At the end of my last post, I was imagining an orchestra — or any other classical music performing group — that created some real sparks. And that made people eager to go to its performances. And, once they’d gone, to come back again.
A group like that might, I wrote, have people saying:
- “I feel welcome when I go to concerts.”
- “There’s a feeling of excitement coming off the stage.”
- “I’m always surprised by what they do.”
- “The orchestra cares about things that I care about.”
- “I can’t wait to go again. I know that something fabulous will happen, even if I can’t say what.”
- “I can tell that there’s excitement here, even if I’m just walking past the concert hall.”
So how do we get people feeling these things, and saying them?
The welcome part should be easy.
- At one of the first Baltimore Symphony concerts this year, Marin Alsop (who of course is the music director) and the musicians went out into the hall at intermission, to talk to people in the audience.

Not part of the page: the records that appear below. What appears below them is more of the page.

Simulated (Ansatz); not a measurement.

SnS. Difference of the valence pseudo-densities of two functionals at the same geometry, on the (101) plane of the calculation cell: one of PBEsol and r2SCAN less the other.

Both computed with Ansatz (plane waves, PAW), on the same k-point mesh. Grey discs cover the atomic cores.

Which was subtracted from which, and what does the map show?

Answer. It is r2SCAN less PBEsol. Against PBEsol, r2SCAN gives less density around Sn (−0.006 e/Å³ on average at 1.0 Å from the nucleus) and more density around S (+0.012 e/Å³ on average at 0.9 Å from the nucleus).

- At the first concert of the Pacific Symphony’s season, the music director asked everyone who was there for the first time to raise their hands, then asked the frequent concertgoers to also raise their hands, and make friends with the newcomers.
- And Stephen Osmond, at the Jackson Symphony’s first concert this year (which I was at), spoke from the stage before conducting. He asked both subscribers and newcomers to raise their hands, and then, talking to the subscribers, and indicating the newcomers, “These people are your new best friends.”
- At Michael Christie’s first concert as music director of the Phoenix Symphony, he and the musicians stood outside the hall to welcome people coming in to hear them.
- During Delta David Gier’s first season as music director of the South Dakota Symphony, he programed a lot of new music, and made himself available in the lobby of the hall after concerts, to talk to people about what the orchestra had played.
I’m sure that many, many more orchestras — and other performing institutions — have done something similar. Years ago (this memory just welled up) I saw La Bohème at the Annapolis Opera. During the crowd scene in the second act, the Annapolis High School band came on stage — with banners saying they were the Annapolis High School Band..That was adorable, and didn’t detract from the opera at all. The audience loved it.
Are these things hokey? Well, maybe not as hokey as Liszt touring Britain with a man who sang funny popular ballads, to make his concerts friendlier, and of course more lucrative (an example I bring up to show that doing things to please the audience isn’t something only people living now would stoop to).
(And then there’s E. M Forster’s adorable account of Lucia di Lammermoor, as performed around 1900 in a small Italian town. which you’ll find in his first novel, Where Angels Fear To Tread: “Families greeted each other across the auditorium. People in the pit hailed their brothers and sons in the chorus, and told them how well they were singing. When Lucia appeared by the fountain there was loud applause, and cries of ‘Welcome to Monteriano!'”)
Though probably the Cleveland Orchestra wouldn’t want to do the things I’ve listed. But in Jackson, the people in the hall clearly loved to be welcomed. Which I’ve been told was also true in Baltimore and Costa Mesa, where the Pacific Symphony plays.
Every classical music group can find its own way to welcome people. Though maybe, too, you don’t want to do the same thing at every concert. One big challenge, in fact, is to thread the welcome through an entire season, so it doesn’t grow stale, but instead (pick your metaphor) it takes root, or grows wings and flies.
(Another extension of this — one any major classical institution already does, or soon will, because it’s the coming thing — is CRM, Customer Relations Management, a fancy term for staying in touch with your customers. Or, in classical music’s case, with the members of your audience. Thanking them, keeping them informed, telling them things that interest them, offering them things they’ll like, asking what they think, listening to them. The benefits are obvious, not just commercially, but from a purely human point of view. Shouldn’t you want to get to know the people in your audience? They’re your biggest fans!)